White women in Manitoba became the first in Canada to gain the right to vote and hold provincial office 101 years ago this January. By 1918, many Canadian women could vote at the federal level, though women in Quebec had to wait until 1940 to win electoral rights in their own province. Asian Canadians were not granted federal franchise until after the Second World War and First Nations men and women were excluded federally until 1960 and in Quebec until 1969.

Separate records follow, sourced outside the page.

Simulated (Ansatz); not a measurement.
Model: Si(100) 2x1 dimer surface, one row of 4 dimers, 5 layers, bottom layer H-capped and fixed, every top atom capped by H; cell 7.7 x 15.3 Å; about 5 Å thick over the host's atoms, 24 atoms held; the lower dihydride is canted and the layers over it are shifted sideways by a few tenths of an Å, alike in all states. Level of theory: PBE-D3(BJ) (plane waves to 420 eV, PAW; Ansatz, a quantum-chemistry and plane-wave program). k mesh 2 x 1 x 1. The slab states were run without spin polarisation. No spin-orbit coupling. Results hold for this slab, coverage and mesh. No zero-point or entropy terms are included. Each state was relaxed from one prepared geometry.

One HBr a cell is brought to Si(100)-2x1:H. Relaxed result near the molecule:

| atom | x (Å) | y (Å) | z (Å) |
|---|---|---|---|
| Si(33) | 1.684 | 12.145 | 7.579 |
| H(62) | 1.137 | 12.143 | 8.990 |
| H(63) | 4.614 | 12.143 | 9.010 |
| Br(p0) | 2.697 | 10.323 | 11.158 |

None of this is exactly ancient history. And according to Montreal journalist and columnist Pascale Navarro, it’s still too soon for Canadian women to rest on their laurels. In her latest work, Navarro, who was honoured with a 2016 Governor General’s Award in Commemoration of the Persons Case, examines gender inequality in Canada, urging readers to take a closer look. “Legally, there is nothing holding us back from experiencing full equality in our everyday lives,” she admits before emphasizing the discrepancy between principle and practice: “Of course, equal rights do not always exist in reality. Wage gaps are still prevalent between men and women, for example.”
Women and Power, the first of Navarro’s books to be translated to English, feels timely thanks to Hillary Clinton’s recent run in the American presidential election and Prime Minister Justin Trudeau’s 2015 formation of Canada’s first gender-balanced cabinet. While applauding Trudeau’s move, Navarro cautions readers that the House of Commons still only includes twenty-seven percent women. “If the government fell tomorrow, Cabinet parity would disappear without debate,” she notes.
Easy to read in a couple of sittings, this short book is straightforward and accessible, avoiding the pitfalls of preaching only to the choir. Navarro makes sure we’re all on the same page by defining gender parity right from the outset: “It means an equal number of women and men elected to government—a sharing of political power between women and men on an equal basis, which means about forty to sixty percent women in power.” Stressing the undemocratic nature of unequal representation, she maintains: “The political system we call democracy means that the people—the population—decides. And the population is made up of at least 50 percent women.”
Women and Power
The Case for Parity
Translated by David Homel
Linda Leith Publishing
Readers may be surprised to learn that Canada lags behind many countries, ranking only sixtieth worldwide when it comes to the percentage of women in Parliament. Welcoming men to feminist discussions, Navarro challenges the perception that quotas discredit women, and includes ample footnotes for those who wish to investigate further.
Acknowledging that many women shy away from politics, finding the environment too hostile and adverse to work-life balance, Navarro rightly insists we need to alter the very nature of the game. While women (like men) don’t systematically make good leaders, it stands to reason that improved representation of women, whose socialization, as Navarro points out, has been more oriented towards care, would be a game changer for women and men alike. “Unfortunately, like the patriarchal system, we ourselves denigrate what is most feminine in us,” she aptly observes in her final chapter, presenting a theme that warrants another whole book. “If they have characteristics considered feminine, men too have a tough time. Concern, care for others, compassion; these things don’t fit well with productivity, performance, and profit.”
Women and Power packs an impressive amount of information into a few pages, serving as an astute update on the issue of gender parity in Quebec and Canada. But beyond just taking stock, the book advances an appealing vision. Inviting “more of the feminine” into the halls of power, Navarro specifies that this isn’t just about making room for women in an established space; it’s about creating a new space that incorporates both women’s and men’s points of view.